1. ITV Report

Study reveals places worst hit by welfare reforms in England and Wales

Effects of benefits reforms will be hardest felt in Blackpool than anywhere else in Britain, according to research. Photo: Phil Noble/PA Archive/Press Association Images

The Government's raft of controversial welfare reforms will take almost £19 billion a year out of the UK economy and hit northern England hardest, according to research.

Residents in the Lancashire resort town of Blackpool will lose out more than anywhere else in Britain when changes to the benefits system kick in, academics at Sheffield Hallam University said.

Former industrial areas including Middlesbrough, Liverpool and Glasgow will also be disproportionately affected.

However, wealthier areas, predominantly in the South, such as Cambridge, Surrey and the Cotswolds, will see the smallest financial losses.

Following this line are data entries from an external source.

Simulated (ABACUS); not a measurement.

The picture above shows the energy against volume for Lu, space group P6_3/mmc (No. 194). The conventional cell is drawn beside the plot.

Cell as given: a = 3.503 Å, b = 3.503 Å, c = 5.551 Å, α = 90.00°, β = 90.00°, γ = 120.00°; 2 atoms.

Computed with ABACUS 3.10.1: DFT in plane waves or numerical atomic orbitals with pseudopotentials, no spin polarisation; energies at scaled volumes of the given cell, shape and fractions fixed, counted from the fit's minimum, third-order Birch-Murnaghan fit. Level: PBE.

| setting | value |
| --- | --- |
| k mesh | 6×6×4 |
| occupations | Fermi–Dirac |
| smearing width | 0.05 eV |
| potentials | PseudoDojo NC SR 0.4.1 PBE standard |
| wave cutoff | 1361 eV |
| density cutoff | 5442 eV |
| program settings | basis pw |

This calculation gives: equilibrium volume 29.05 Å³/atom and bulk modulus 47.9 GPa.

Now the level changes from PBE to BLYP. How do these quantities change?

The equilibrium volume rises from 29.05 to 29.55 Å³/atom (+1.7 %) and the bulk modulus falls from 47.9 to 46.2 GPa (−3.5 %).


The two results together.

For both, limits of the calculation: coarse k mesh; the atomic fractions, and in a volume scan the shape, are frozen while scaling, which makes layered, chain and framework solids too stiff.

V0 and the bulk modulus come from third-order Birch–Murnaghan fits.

The government has introduced the biggest shake-up of the welfare system for years

Researchers assessed the financial impact of changes made to housing benefit - including the so-called bedroom tax on public housing tenants who have unused rooms - disability living allowance, child benefit, tax credits, council tax benefit and several other benefits.

Places worst hit by welfare reforms

The list below shows which towns and cities in each British region will be hardest hit by Government welfare reforms.

Researchers calculated the average amount that every working-age adult stands to lose in each region of Britain per year. This average figure allowed them to gauge how much each area would be affected.

  • North East: Middlesbrough £720
  • North West: Blackpool £910
  • Yorkshire and the Humber: Hull £630
  • East Midlands: East Lindsey £610
  • West Midlands: Stoke £670
  • East of England: Tendring £620
  • London: Westminster £820
  • South East: Hastings £690
  • South West: Torbay £700
  • Wales: Merthyr Tydfil £720
  • Scotland: Glasgow: £650

Professor Steve Fothergill, from Sheffield Hallam's Centre for Regional Economic and Social Research, led the study, which was based on a range of official statistics, he said:

Some individuals are relatively unaffected by the welfare reforms whereas others face multiple financial losses arising from different elements of the reforms."

A key effect of the welfare reforms will be to widen the gaps in prosperity between the best and worst local economies across Britain.

"Our figures also show the coalition Government is presiding over national welfare reforms that will impact principally on individuals and communities outside its own political heartlands."